After reading the last post, you may already be upset about how much your bank is eating up your money.
Now new banking reform rules intended to help the general public avoid overdraft penalties could end up doing more harm than good.
Starting next week, banks all over the United States will be required to give customers the choice to opt out of overdraft protection for ATM and debit card transactions. That means they won’t be able to charge you a fee if you overdraft. Instead your card will simply be declined.
But it could also be the end of free checking at many banks and credit unions. Not to mention a wave of new fees.
It’s important to note that these new rules do not apply to personal checks. But it could have a major effect on what you’re charged to open and maintain a checking account as well as how much your bank charges when you order checks.
According to the Government Accountability Office, the revenue financial institutions have collected from checking and savings accounts jumped around 50% within the last 10 years.
Overdraft fees nearly doubled in the last decade reaching more than $37 billion according to banking industry analysts. Of that $37 billion, half of it came from fees paid because of overdrawn ATM and debit card transactions.
But when the new overdraft rules kick in next week much of that money could disappear. Many banks are concerned that they’ll lose tens of millions of dollars.
They’re going to have to make that money up somewhere.
Where Will the Money Come From?
“I think higher fees are inevitable,” says senior financial analyst Bob Meara with Celent in Atlanta.
Meara believes people will have to deal with fees for services they’re used to getting for free, and possibly even an onslaught of checking accounts that don’t allow paper checks.
You might have to pay a fee to receive your monthly statement in the mail. You could be charged for conducting transactions at the bank with a teller. Some banks may charge monthly maintenance fees for everyone with an account that isn’t profitable.
It can cost between $250 and $300 a year to maintain one checking account. If your account isn’t generating that much revenue, your bank is losing money.
Plus, because of the slow economy brought on by troubles in the financial industry, many banks had been relying on non-interest income to stay afloat. The Government Accountability Office says fees make up 27% of banks’ revenue.

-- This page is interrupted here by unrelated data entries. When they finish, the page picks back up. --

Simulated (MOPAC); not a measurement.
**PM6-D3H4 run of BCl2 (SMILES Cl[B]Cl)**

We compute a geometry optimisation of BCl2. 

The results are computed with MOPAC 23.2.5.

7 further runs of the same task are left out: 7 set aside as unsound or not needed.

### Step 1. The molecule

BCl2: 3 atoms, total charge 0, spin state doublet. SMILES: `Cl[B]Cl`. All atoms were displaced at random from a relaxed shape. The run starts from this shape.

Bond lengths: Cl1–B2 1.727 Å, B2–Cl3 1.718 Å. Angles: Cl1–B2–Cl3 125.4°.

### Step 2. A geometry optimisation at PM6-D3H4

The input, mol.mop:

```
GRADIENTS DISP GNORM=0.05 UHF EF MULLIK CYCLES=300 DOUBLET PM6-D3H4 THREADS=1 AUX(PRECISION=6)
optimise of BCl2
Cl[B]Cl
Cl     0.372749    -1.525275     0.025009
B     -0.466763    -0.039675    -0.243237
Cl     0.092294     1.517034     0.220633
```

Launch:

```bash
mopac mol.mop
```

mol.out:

No one is going to shed any tears about the hardships of most financial institutions. Many of us blame them for getting us into this economic mess in the first place. But the bottom line is that everything is connected and it will come back around to affect you and your life.
What Can You Do?
At Check Advantage, we obviously hate to hear about the possibility of banks creating checking accounts that don’t include personal checks. That really doesn’t make sense when you consider that the latest Federal Reserve Study indicates more than 30-billion checks are written every year.
But what we hate even more is hearing that hard-working people like you are being taken for a ride.
You can avoid some of the extra costs banks inflict upon their customers when you order personal checks online from Check Advantage. Our every day low prices are as much as 75% less than what your bank would likely charge you.
Hopefully, the change in rules will have a mostly positive effect on banking customers.
The impact may not be as severe as some are predicting. Many banks report that only about half of their customers are opting out of overdraft protection. The rest want it to continue.
However, getting rid of unnecessary overdraft fees might be a smart idea. Wouldn’t you rather use personal checks, cash or even a credit card after your debit card is declined? Or would you rather pay a $20 to $35 fee?